TIMBER FRAME DETAILS

Wooden timber frame construction in progress.

Kingpost truss, rough-sawn black cherry timbers.

Timber Framing is an ancient building craft dating back thousands of years, a system of building the skeletal framework of structures using large wooden posts (vertical), beams (horizontal) and braces (diagonal), fastened to each other with handcrafted joinery and locked in place with wooden pegs. This method of construction was brought to this country in the 1600’s by the European immigrants of England, Germany, Holland, and France. Each ethnic group brought with them their own building traditions, which included individual preferences for timber species, joinery, and framing styles. In the New World that these settlers created, and prior to the Civil War and Industrial Revolution, virtually all barn and house frames were built of heavy timber construction, (only back then it wasn’t referred to as “timber framing”, it was simply “carpentry”). The standard joint used to fasten these timbers together is the mortise & tenon joint. Its origins in woodworking can be traced back to approximately three thousand years ago.

I believe in traditional timber frame designs, based on historical precedent, in which the frame is thought of in a three-dimensional form, and layered with timbers running in alternate directions. Each layer tied the building in a direction opposite to adjoining layers. For instance, a timbered floor system links the structure across its width and length. The tie beams join the building across its width again, and continuous top plates tie the building longitudinally once more. These overlapping layers determine the strength of a traditional timber frame, leaving the pegs as a supplement to the system and therefore not entirely dependent on them. Many of today’s modern timber frame designs eliminate the continuous top plate, considered the most important element in traditional timber frame structures. These nontraditional designs use full cross-section bents, where rafters tenon into post tops, and the bents are connected with short-tenoned members of one bay’s length. Pegs hold these bents together, causing the braces to put many joints in tension, instead of relying on the hold-down capacity of the top plate as was done in traditional timber frame designs.

My choice of joinery layout on timbers is accomplished using a traditional system believed to have been developed here in America around 1800, called Square Rule Layout. This system replaced the older and more time-consuming method, which was brought here from Europe and called Scribe Rule Layout, in which each timber was laid out on the ground and scribed, or custom fit to its mate. In Square Rule Layout, small reductions, or housings are cut at joint locations, thereby creating a slightly smaller, perfect inner timber that is square, straight, and uniform in size, thus overcoming any organic or milling irregularities and allowing the pre-cutting of timber joinery and bypassing the repeated assembly/disassembly process that was inherent in the Scribe Rule technique.

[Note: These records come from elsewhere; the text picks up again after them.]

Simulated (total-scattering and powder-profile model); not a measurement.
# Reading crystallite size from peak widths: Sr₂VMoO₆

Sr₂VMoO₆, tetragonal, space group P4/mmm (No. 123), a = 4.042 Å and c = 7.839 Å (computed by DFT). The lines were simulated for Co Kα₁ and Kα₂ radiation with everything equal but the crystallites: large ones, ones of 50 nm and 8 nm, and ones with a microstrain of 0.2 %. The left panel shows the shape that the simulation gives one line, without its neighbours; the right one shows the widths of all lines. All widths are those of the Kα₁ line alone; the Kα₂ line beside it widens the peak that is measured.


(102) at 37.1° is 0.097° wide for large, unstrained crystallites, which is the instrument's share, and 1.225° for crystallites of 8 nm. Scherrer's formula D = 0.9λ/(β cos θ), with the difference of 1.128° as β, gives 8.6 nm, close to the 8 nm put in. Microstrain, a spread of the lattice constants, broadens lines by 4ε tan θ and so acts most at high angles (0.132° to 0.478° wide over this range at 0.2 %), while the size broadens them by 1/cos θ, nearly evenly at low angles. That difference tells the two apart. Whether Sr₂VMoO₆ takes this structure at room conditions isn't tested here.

In timber frame construction, timber size is largely determined by the frame design, the load placed on each individual timber, the species and grade of each timber, and the design (strength) values allocated to that particular species. For example, eastern white pine has relatively low design values when compared to, say, northern red oak, which will in turn necessitate slightly larger timbers in your frame.

Another issue related to structure size is the fact that only continuous-length tie beams, which span the width of traditional timber frames and were standard in barn and house frames of the past, are incorporated within the frameworks that I build. These tie-beams and their joinery must be able to withstand the tensile stresses that can be generated within a frame, and it is my belief that a continuous length tie-beam, as opposed to one that is spliced and/or splined (and occasionally seen in modern frames), will stand up to these structural forces the best. There are less-critical forces acting on timbers that run parallel with the ridge line (top plates), therefore scarfed (spliced) timbers can be, and traditionally were, used in these locations to lengthen a structure when desired.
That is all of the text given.